In the late 1980s, the Bears (a briefly great band, not the football team) pointed out, “This world hangs by a slender thread/Trust.” Daily Beast columnist and MSNBC pundit Alter argued Monday that Hillary Clinton’s current political malaise is rooted in her failure to trust the American people rather than in any real wrongdoing on her part.
“Hillary’s problem is not the emails story itself, but her response to it, which has been halting and defensive,” declared Alter. “The reason so many voters don’t trust Hillary is she doesn’t trust them. Trust is reciprocal. If she trusted the public more, she would be mixing it up in the media more, like [Donald] Trump, and betting that the public will eventually sort out the truth.”
The Week’s Paul Waldman agrees with conservatives that the undercover Planned Parenthood videos raise a profound moral issue, but disagrees sharply with them over what that issue is. In a Friday post, Waldman asserted that “this controversy simply has nothing to do with fetal tissue” and claimed that it’s really about the right’s disgust with women’s sexual “autonomy.”
“Republicans have always hated Planned Parenthood, not only because it provides abortions but because it's a forthright advocate on behalf of women's rights to control their own reproductive lives,” wrote Waldman. “Nothing is more horrifying to a certain kind of conservative than a woman who has sex because she wants to, and does so without being punished for her sin.”
There’s going to be a Top Gun sequel, Lifestyles of the Rich and Famous is coming back, and Bloom County has already returned. Still, suggests Esquire's Pierce, when it comes to things that have the 1980s written all over them, these days Donald Trump is the king of the mountain.
In a Tuesday post, Pierce contended that Trump “was one of the purest products of the Age of Reagan, which was nothing if not a celebration of vulgar excess, whether that was illustrated by the excessive opulence of people like Trump or the excessive self-regard of the mindless nationalistic chest-beating that kept Reagan's administration aloft through scandal after scandal. In that time, the country was louder and more stupid than it had been for a very long time.”

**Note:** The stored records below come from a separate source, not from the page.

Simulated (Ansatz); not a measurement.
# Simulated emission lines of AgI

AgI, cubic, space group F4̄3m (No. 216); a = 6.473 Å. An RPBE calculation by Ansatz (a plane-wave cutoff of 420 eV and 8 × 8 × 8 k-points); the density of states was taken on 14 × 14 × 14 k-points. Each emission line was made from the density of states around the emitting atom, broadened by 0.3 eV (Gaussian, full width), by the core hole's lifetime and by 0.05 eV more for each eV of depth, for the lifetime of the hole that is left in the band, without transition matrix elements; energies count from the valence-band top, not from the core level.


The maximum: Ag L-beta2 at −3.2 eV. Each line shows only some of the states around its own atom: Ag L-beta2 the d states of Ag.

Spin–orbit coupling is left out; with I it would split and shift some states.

When you think of tough crowds, Philadelphia sports fans or the audience for Amateur Night at the Apollo may come to mind. The Washington Monthly's D.R. Tucker thought of the “right-wing Republicans” he expects will heckle Pope Francis when the pontiff speaks before a joint session of Congress late next month.
“Joe Wilson’s…infamous 2009 'You lie!' outburst will be considered a term of endearment relative to what ultra-conservative Republicans will holler when the Holy Father discusses income inequality and climate change in his speech,” wrote Tucker in a Sunday post. “Right-wing obnoxiousness has no known limits, and it’s a guarantee that you will see Republicans on their worst behavior on September 24…Their contempt will thrust forth like the ‘chestburster’ in Alien. Their voices will vibrate with venom.”
For close to a hundred and fifty years, the elephant has represented the Republican party, but The American Prospect’s Meyerson suggests that these days, a more fitting choice for the GOP’s symbol would be an extended middle finger.
In his analysis of Thursday’s prime-time presidential debate, Meyerson, who also writes a weekly column for The Washington Post, identified several of the candidates onstage in Cleveland as “Fuck-You Republicans.” He explained that some FYRs, such as Ted Cruz and Scott Walker, qualify by dint of ideology; others (Donald Trump, Chris Christie) make it in mostly through anger and abrasiveness.
If you watched Thursday night’s Republican debate and wished that a onetime Green Party presidential nominee had been asking the questions, then you agree with Washington correspondent John Nichols, who thinks Ralph Nader would be the “ideal prospect” to moderate presidential debates for both major parties.
Spoilsports might argue that Nader’s fifty-year record of lefty activism would make him a problematic choice to host a GOP debate. Nichols sidesteps that issue by pointing out that Nader is “neither a Republican nor a Democrat” and, besides, “he knows every issue, and he is on to every dodge that every contender might attempt when it comes to addressing the issues.”
Imagine an Abortion Pride Day parade in which women march while pushing empty strollers and baby carriages. That’s not far off from what Mother Jones pundit Drum recommended in a Wednesday post.
Drum suggested that women who’ve had an abortion and believe they made the right choice ought to say so publicly, and that they should view out gays and lesbians as role models in that regard: “As long as gays stayed largely closeted, it was easy for most people to think there weren't very many of them…[but] as more and more gays came out, that view was forced to fade away…The same is true of abortion…When it turns out your next-door neighbor had an abortion? Or the waitress at the diner you go to for lunch? Or your doctor? Then it gets a little harder to think of it as something unusual and sort of icky. It's just something people do.”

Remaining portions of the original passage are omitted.